2005 Salt Lake City Annual Meeting (October 16–19, 2005)

Paper No. 2
Presentation Time: 1:50 PM

REGIONAL GROUNDWATER CONTROL OF SLOPE STABILITY IN THE GLACIAL LAKE DULUTH BASIN, MINNESOTA


MOOERS, Howard D., Earth and Environmental Sciences, University of Minnesota Duluth, 230 Heller Hall, 1114 Kirby Drive, Duluth, MN 55812, WATTRUS, Nigel J., Large Lakes Observatory and Department of Geological Sciences, University of Minnesota, 203 Research Laboratory Building, 10 University Drive, Duluth, MN 55812 and MOSSBERGER, Irvin G., Geological Sciences, University of Minnesota, 230 Heller Hall, 1114 Kirby Drive, Duluth, MN 55812, hmooers@d.umn.edu

Glacial Lake Duluth occupied the western end of the Lake Superior Basin dammed between a series of moraines on the west and the active ice margin on the east. At least three and possibly four phases of the lake existed between successive ice advances. The resulting stratigraphy consists of thin (4-7 meters) shallow water lacustrine sequences interbedded with thick (up to 40 meters) lacustrine clays or clayey tills. The shallow-water sands are hydraulically connected to sediments of a large moraine complex composed primarily of coarse outwash. Groundwater recharge and resulting high hydraulic head in the moraine result in artesian conditions in the hydraulically-connected sands of the Lake Duluth sedimentary sequences.

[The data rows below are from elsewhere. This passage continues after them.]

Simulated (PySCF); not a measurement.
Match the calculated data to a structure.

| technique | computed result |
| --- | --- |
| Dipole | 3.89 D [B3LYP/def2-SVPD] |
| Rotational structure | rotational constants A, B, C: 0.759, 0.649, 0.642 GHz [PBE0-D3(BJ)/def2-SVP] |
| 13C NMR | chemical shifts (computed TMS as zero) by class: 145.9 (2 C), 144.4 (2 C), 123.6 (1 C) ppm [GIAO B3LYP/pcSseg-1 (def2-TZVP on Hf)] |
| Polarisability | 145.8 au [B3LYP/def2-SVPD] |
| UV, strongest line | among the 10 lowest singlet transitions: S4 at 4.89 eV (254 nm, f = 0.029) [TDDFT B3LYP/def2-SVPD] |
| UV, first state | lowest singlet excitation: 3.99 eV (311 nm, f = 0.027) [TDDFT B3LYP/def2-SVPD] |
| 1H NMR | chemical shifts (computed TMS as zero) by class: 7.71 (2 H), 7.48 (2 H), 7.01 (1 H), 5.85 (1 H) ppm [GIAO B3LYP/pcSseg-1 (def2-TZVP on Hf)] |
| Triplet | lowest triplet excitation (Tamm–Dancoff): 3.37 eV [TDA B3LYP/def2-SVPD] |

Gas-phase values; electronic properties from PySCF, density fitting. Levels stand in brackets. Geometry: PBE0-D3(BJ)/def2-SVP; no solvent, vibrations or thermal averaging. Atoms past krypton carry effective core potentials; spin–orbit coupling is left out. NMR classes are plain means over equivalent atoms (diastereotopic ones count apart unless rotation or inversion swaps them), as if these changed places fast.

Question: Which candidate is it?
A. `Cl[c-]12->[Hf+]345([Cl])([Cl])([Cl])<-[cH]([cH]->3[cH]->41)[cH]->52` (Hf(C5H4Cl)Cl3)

The regional topography slopes toward the axis of the Lake Duluth Basin and the potentiometric surface of the confined aquifers exceeds the surface elevation throughout much of the central part of the former lake basin. In this area groundwater seeps are common. Groundwater seeps are concentrated in areas where the potentiometric surface intersects the land surface. One occurrence of groundwater discharge allows analysis of the failure potential of the lacustrine clays. Groundwater discharge is occurring around the perimeter of a drained beaver pond. The discharge is focused at discrete points that are identified by the presence of large sand volcanoes. The sand volcanoes are located along fault scarps that are the surface expression of rotational slumps. A Mohr-Coulomb failure analysis suggests that small reductions in shear strength or small local increases in shear stress lead to failure of the clay by rotational slumping. Our analysis indicates that even the damming or draining of a beaver pond three meters deep can trigger slope instability. Once groundwater has a conduit to the surface along fault scarps, volume loss of sand from the aquifer perpetuates the processes of slumping, dewatering, and further aquifer volume loss.